Machine‑learning fusion of hourly E-GVAP near‑real‑time GNSS ZTD: ERA5-referenced evaluation and uncertainty estimation

Hourly near-real-time (NRT) GNSS zenith total delay (ZTD) observations provide continuous information on tropospheric variability and are increasingly used for tropospheric monitoring. Within E‑GVAP, many analysis centres (ACs) deliver hourly NRT ZTD estimates over Europe. While this multi‑centre setup provides redundancy, analysis-to-analysis differences in processing strategies and varying data availability/latency introduce time and site-dependent inconsistencies that complicate downstream use.

We present a machine‑learning (ML) fusion framework that combines hourly NRT ZTD from E-GVAP AC streams into a single, quality-controlled consensus ZTD with an associated uncertainty estimate. The ML component is formulated as a lightweight supervised “ensemble/meta‑learner”, where each AC is treated as an expert and the model learns adaptive, station, and time-dependent weights from features derived only from the NRT streams and station metadata. Predictors include Inter AC consistency metrics (spread/robust dispersion), recent ZTD tendencies, station coordinates, and completeness (latency indicators). The ML fusion is benchmarked against robust non‑ML baselines (mean, median, and best single‑AC selection).

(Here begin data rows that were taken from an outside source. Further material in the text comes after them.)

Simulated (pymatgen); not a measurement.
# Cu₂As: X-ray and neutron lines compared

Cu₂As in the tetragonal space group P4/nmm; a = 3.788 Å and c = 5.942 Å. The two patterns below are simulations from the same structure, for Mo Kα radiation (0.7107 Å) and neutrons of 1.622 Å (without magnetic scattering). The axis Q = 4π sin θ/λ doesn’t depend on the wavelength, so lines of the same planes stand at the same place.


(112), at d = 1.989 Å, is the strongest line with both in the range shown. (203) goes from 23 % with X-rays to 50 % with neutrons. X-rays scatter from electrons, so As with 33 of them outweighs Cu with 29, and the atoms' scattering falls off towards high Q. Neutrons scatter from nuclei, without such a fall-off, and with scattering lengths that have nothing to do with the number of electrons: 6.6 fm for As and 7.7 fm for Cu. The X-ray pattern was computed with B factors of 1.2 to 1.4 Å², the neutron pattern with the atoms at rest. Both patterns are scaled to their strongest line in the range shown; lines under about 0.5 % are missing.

To avoid dependency on post‑processed tropospheric final products (e.g., IGS/CODE final ZTD), performance is assessed against ERA5 reanalysis by deriving station‑specific hourly tropospheric delays at each GNSS site, accounting for model and station height differences. Station surface pressure is used to compute the hydrostatic delay and isolate the wet delay component, enabling targeted evaluation of humidity‑driven variability. We quantify bias, dispersion, and temporal variability for individual AC solutions and for the fused product, and examine how learned weights and uncertainty respond to changing meteorological regimes and data availability. The resulting hourly and uncertainty/QC information support more reliable NRT tropospheric products for monitoring and assimilation‑oriented workflows.